David Yates, the director of the last four Harry Potter features, announced his intentions to develop a film version of Doctor Who. Cinematic adaptations of ongoing television series are usually set in the world of the show with the same cast (South Park, X-Files, the Simpsons, etc.) but Yates intends to do a complete reboot, set in its own universe.
This brings to mind the approach of film adaptations of ongoing monthly comic books, in which decades of stories with no end in sight are culled into a two-hour feature and a bunch of sequels, to be released at the same time. I think a Doctor Who movie series could work the same way, fashioning elements of the show into a different format. But there will be some significant structural differences.
If Yates and company had chosen to do films in the world of the show, they could rely on the TV series to fill in any blanks. Now, the first movie will have set the tone for the rest of a series where part of the appeal is that anything can happen, and one episode can be completely different from the next.
The concept of Doctor Who is perfect as a television show. In every serial, the Doctor and his companion(s) can have adventures in an entirely different setting. Every few years, the sidekicks depart (usually replaced the next episode) and the Doctor regenerates, a process that allows another actor to play the role. The regeneration angle could allow the film series to continue for as long as the original. Presumably, the actors for the movies will be better known than those cast in recurring roles for the TV show.
Since the 2005 relaunch, the show has a formula with the introduction of each companion. There’s one adventure in the present, in which the Doctor meets the companion, and they decide to journey through time and space. That’s followed by an adventure in the future and an adventure in the past. A film will likely have to compress all of those beats into one storyline, as the Tardis isn’t as impressive if they just spend the majority of the first movie in one time period, and that time-travel element would have to be demonstrated during a two hour feature.
As a result the Producers might want to save the biggest villains (the Daleks, the Master and the Cybermen) for the sequels. The first one’s going to be busy enough, especially if they want an explanation for why the Tardis always resembles a police box from the 1960s and why the Doctor got his name, aspects of the show that are taken for granted. Once the set-up is out of the way, each sequel could be set primarily in one time and place.
The companion’s arc raises some other long-term questions for the screenwriters. How long will the supporting characters be meant to stick around? Would there be a new movie arc with the introduction of each new companion?
The show generally introduces original enemies and allies every season, which suggests another concern for any potential screenwriters. Should the movies introduce new characters, or just feature film versions of old characters? For example, will the doctor’s companion be someone entirely new or someone else playing Sarah Jane? Could there be a film version of Sharez Jak, or would there be a villain created entirely for the movies?

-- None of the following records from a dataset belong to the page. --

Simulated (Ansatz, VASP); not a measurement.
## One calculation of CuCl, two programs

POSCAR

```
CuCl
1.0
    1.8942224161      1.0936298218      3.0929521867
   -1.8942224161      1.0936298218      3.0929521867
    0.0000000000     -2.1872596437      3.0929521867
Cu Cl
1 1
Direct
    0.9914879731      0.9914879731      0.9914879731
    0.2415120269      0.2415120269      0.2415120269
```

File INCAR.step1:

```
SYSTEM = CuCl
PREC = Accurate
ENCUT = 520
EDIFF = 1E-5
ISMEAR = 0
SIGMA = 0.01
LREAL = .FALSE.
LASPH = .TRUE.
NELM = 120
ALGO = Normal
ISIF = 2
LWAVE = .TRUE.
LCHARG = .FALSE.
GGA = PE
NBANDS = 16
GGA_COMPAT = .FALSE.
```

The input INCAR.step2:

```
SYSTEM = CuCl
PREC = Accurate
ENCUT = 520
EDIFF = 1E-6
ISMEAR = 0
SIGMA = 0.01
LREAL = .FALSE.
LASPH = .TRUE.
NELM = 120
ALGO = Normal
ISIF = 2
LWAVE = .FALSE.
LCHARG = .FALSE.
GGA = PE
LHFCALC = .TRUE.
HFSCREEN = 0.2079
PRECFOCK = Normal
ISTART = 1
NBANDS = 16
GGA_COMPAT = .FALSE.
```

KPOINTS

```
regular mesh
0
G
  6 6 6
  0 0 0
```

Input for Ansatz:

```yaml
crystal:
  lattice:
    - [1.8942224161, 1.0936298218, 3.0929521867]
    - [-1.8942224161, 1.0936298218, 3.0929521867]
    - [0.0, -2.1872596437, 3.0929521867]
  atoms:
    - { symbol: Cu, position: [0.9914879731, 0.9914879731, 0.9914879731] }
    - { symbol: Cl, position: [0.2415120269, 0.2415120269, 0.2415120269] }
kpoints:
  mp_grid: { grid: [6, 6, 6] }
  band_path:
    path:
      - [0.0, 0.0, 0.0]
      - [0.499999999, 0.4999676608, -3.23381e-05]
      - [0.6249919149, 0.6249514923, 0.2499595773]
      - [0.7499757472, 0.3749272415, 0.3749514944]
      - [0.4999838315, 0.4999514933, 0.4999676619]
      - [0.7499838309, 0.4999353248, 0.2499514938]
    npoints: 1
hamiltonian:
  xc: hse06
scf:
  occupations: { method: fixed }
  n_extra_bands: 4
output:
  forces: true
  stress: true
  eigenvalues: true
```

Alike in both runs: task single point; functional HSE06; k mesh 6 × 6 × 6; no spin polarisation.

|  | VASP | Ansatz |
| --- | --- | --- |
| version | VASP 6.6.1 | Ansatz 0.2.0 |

You could argue that rehashing decades of old characters isn’t the appropriate way to adapt a series that is consistently innovative. But if you’re going to do new aliens, villains and companions, what’s the point to not tying the films to the world of the original Doctor? Wouldn’t the point of a film adaptation be to use characters and concepts that have already been successful?
The iterations of the Doctor have all been unique, which raises another question. How would the actor in the film play the role differently than if he had been cast in the TV show? He’d have to take into account the probability that someone else will take over their role, with a persona that may be as different from his interpretation of the role as Patrick Troughton’s take on the Doctor was from William Hartnell’s. He would also be more free to incorporate elements of earlier performances.
There are some significant storytelling opportunities with a film reboot. This can be a Doctor who hasn’t fought the Daleks, the Cybermen or the Weeping Angels. He hasn’t been involved in the affairs of mankind for the last few decades, so it’ll all be new to him. There is a lot of potential in that, and it would further distinguish the films from the TV show.
In a series about time travel, they could play around with the idea that the Doctor will interact with humanity’s past in his future. So there would be references to the Doctor in pivotal moments from human history, and he wouldn’t know anything about that, as he had just arrived to Earth. So a possible arc that can’t be done in the show any more could involve his decision to step into that role, and become the already-legendary figure.
I love the show, but I wouldn’t mind a parallel film series. The movies can do stuff the show can’t do, with a much higher budget and the ability to feature the Doctor before he became an institution. Meanwhile, the TV series will always have longer character arcs, more nuanced performances (as the Doctor and his companions will have a much higher screen-time) and greater variety in the subject matter. The two could coexist, just as the Batman comics co-exist with Christopher Nolan’s take on that franchise, and the Spider-Man comics will co-exist with Marc Webb’s reinvention.